There was much more in the ending that was even happier, and I even shot it. And I took it away because I felt like I needed to leave it in a place where each person from the audience could make their own interpretation. But yes, I do want it to be a happy ending, because otherwise, Jack would have killed himself that night. It’s like, why would you go on living if the world’s going to be such a horrible place? And also, to me the ending is about, I think, “Love can heal anything.” I think that’s something so pure that it can only make sense in the context of two adolescents who believe their first love is going to go on forever. And you never know, probably Jack and Allie are not going to make it. [Laughs] But you needed to leave it in that moment.

It sort of reminds me of the ending of The Graduate, where they’re both sitting in the back of that bus, and it’s like, “Yeah, we’re happy.” It depends on when you cut. Five seconds earlier or five seconds later, it can be a completely different movie. Maybe we just stick with Allie looking at that empty prairie, she’d be like, “Oh, fuck.” That could be really depressing. But no, it’s a moment where she’s encouraged, like, “Oh, I know they’re coming back. I’ll just wait inside.”

Photo: Magnet Releasing

Visually, the film is breathtaking. Were you pulling from any particular visual references?

That was the one thing I avoided all the time. And I found that with both my production designer and my cinematographer, on the first meeting, it’s like, “Well, I would like to know the references you have for this film,” and I’m like, “None!” And they really fought against this, just to find a starting point. I was like, “No, no, no, I want to make this something unique.” With the production designer [Patrick Salvador], we discussed the paintings of Andrew Wyeth, and with the cinematographer [Xavi Giménez], I showed him Bunny Lake Is Missing, which has very long tracking shots across the house and things like that. Because I knew, “Okay, at least I’m going to show you a black and white picture, so that you can think of lenses and camera moves and stuff, but don’t get any sense of what the [film should literally look like].” I also fought to shoot in a real house. They tried to get me to shoot on a soundstage, and from the beginning, I was like, “No. I want a real house, with every room lived in.”

I wanted to be able to move in and out of the house, have real light coming from the windows. There’s hardly any artificial light in the whole movie. It’s all shot with available light, except for the attic, which was the only thing with the soundstage. And we tried to make it real, and bright. I thought that Jack needed a feel of the ideal summer you would always want to go back to. Otherwise, it’s like, why would Jack want to go on with this, if it wasn’t a happy place for him? So I wanted to avoid darkness. There’s just that one scene where they play Risk, and the rest of it is very bright and sunny, and I used this approach for everything.

Now that you’ve tackled your first feature, what are you working on next?

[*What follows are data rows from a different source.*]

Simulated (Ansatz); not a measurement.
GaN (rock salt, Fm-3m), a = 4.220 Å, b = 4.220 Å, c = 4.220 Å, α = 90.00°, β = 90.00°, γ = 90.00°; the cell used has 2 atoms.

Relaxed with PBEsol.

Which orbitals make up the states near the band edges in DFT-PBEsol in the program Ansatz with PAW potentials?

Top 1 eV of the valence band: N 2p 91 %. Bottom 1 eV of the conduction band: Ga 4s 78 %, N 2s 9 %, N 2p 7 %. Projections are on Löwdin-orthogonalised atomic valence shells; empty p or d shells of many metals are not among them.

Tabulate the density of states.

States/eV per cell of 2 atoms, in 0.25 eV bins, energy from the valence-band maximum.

Well, there are three scripts. I wanted those more ambitious projects that would not get greenlit for a new director. Now they might. Also, I really would like to do a TV series. I’m working on something along those lines. What I do want to do, I want to switch gears. It will not be scary, it will not be super dramatic. I would like to do something, probably still stick to fantasy, but more lighthearted. I also think the second time you come around, you need to surprise people. Otherwise, if you do something that’s too similar to your first movie, it’s like you get locked in a box where people expect certain things from you. It’s funny, because I’ve gotten six offers to direct movies, even before the movie comes out, and they all deal with people locked up in a house, and it’s like, “No, thank you.” When I was working with Bayona, that was again a concern after The Orphanage. They offered us every sequel out there for a horror movie, and we really knew we didn’t want to do another horror film.

In a way, as different as The Orphanage and The Impossible are, I think there are some links there when you see them together, and you probably can find them with Marrowbone also. Now that Bayona is doing his own thing and I’m doing my own thing, you’ll probably be able to go back to The Orphanage and trace who was who. Like, “Okay, this belonged to Bayona, and this was Sergio’s part.” But I don’t know. I just hope to be shooting next summer. I just don’t want to stop directing ever. It was so much fun.